Smiling Senior Couple - Love & (Gasp!) Sex Later in Life article

Most young people sigh sentimentally when they see an elderly couple walking hand-in-hand. Just don't ask them to envision anything more overt between people old enough to be their parents or grandparents.

But the truth is, love, romance and even sex can (and should be) still very much a part of later life. There is a love life for seniors – just don't call them seniors, said Dr. Dorree Lynn, a psychotherapist and relationship expert.

"Senior is not a word I use," Dr. Lynn said. "I'm an advocate for pro-aging and the issue around seniors is nobody knows what a senior is. We need to reframe aging and continue to find different words that mean different ages. I tend to use the word sage or elder."

Whatever you call them, they're still looking for love if they're alone, she said.

"A Northern metropolitan woman might say, 'I want a friend with benefits,' or 'I just want a nice relationship,'" she said. "In the South, marriage tends to be the more acceptable option. The statistics show that if people have had a good marriage, that's what they look for again. If they've had a rough time, they're generally afraid to date altogether for a while and afraid of marriage."

Still, older folks might hesitate to put themselves out there for fear that they are too old. They compare themselves to what they used to look like when they first started to date, and the reflection in the mirror might give them pause.

"Everyone has aged and everyone thinks no one else has aged," Dr. Lynn said. "They think, 'I've put on a few extra pounds or extra wrinkles, and who's going to want me?' I think fear keeps people from dating."

Dr. Lynn said that even when someone gets over fear that they are too old, a big hurdle for people later in life is figuring out how to meet someone. Many are uncomfortable with online dating and hope that they will meet someone at church or synagogue, or that a friend will introduce them to someone. Too passive, she said.

"Dating smart is an education," Dr. Lynn said. "How does one learn to pick out the good fish. How do you learn what you want and still keep an open enough mind so that you might expect the unexpected. People who are looking to start dating again don't think of themselves as a commodity. I say dating is like shopping, except you have the control. Of course, it's also scary. It's like shopping with your heart on your sleeve."
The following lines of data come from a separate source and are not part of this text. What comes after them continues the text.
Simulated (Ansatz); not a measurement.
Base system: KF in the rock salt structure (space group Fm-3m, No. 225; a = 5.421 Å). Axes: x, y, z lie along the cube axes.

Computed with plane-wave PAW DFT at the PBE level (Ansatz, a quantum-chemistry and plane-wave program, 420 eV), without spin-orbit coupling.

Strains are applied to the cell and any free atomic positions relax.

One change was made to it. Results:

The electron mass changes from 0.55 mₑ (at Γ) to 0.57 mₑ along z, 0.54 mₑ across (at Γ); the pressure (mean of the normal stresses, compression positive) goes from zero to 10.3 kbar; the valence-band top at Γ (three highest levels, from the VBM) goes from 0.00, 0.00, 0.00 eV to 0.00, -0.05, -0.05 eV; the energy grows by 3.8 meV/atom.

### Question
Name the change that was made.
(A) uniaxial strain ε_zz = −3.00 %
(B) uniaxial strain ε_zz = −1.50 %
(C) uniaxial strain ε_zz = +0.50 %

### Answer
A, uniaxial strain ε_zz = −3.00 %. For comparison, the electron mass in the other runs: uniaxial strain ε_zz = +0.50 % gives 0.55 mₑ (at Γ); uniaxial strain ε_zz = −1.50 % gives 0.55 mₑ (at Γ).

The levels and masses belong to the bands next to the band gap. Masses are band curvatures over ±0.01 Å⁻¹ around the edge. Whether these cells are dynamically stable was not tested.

And that shopping trip can often include sex, although Dr. Lynn said we could use sex education for the older population.

"There is no three-date rule at this age that you have to sleep with somebody or not sleep with somebody," she said. "We need as much sexual education for this population as we need for young people. Because it's a myth that people are no longer interested in sex."

She said that the sex is different at this age.

"Look, you're not going to have 16 orgasms a night. Nobody is still a bunny bouncing around. Unfortunately, women and men have this image that they are not sexual because sex is not the same," Dr. Lynn said. "The truth is, the last time I looked, sex has no expiration like it's on a milk bottle. Sex is something that, as long as people are healthy, they can have until the end of their life."

That difference can actually make for a better sex life than people had when they were younger, she said.

"Sex can actually be better because everything has slowed down and people slow down, so they can take their time and learn how to touch and caress," she said. "If one slows down, one starts to feel. And many people in mid-life or older have forgotten how to feel because they've been too busy. The nice thing about being older is you can learn a whole new way to be in connection, including a lot more touch. When sex is motivated strictly by hormones, as it often is when we are young, you don't have to bother thinking about anything. As you get older, you do have to think."

And, despite the stereotype, men as well as women are looking for meaningful connection, she said, although men may seem to recover more quickly from the loss of a partner.

"The old adage says – and I believe it holds true – that men replace and women mourn. Women carry the dreams of what our past relationships were and weren't. Men can blot out things much faster. Women are more complex," Dr. Lynn said.

And, she said women don't need to compete with lovely, firm 20-somethings, despite messages from our youth-oriented society.

"Women and men – maybe more so women – forget that they are a find, that they are worthwhile. They really do think that because of our very youth-oriented society, they have no value and that no one is going to want them. Women forget that men at this age have man boobs and pot bellies and that maybe what they want at this age is not what they used to have. Maybe they are ready for a different kind of person."

Dr. Lynn said the most important thing to remember is that love, desire and intimacy are possible at any age, but that they have to be sought.

"Fear is a factor, but you have to remember that everyone is a spotted pony – no one is perfect," Dr. Lynn said. "If they sit at home and do nothing, Mr. or Mrs. Charming is not going to be knocking at their door."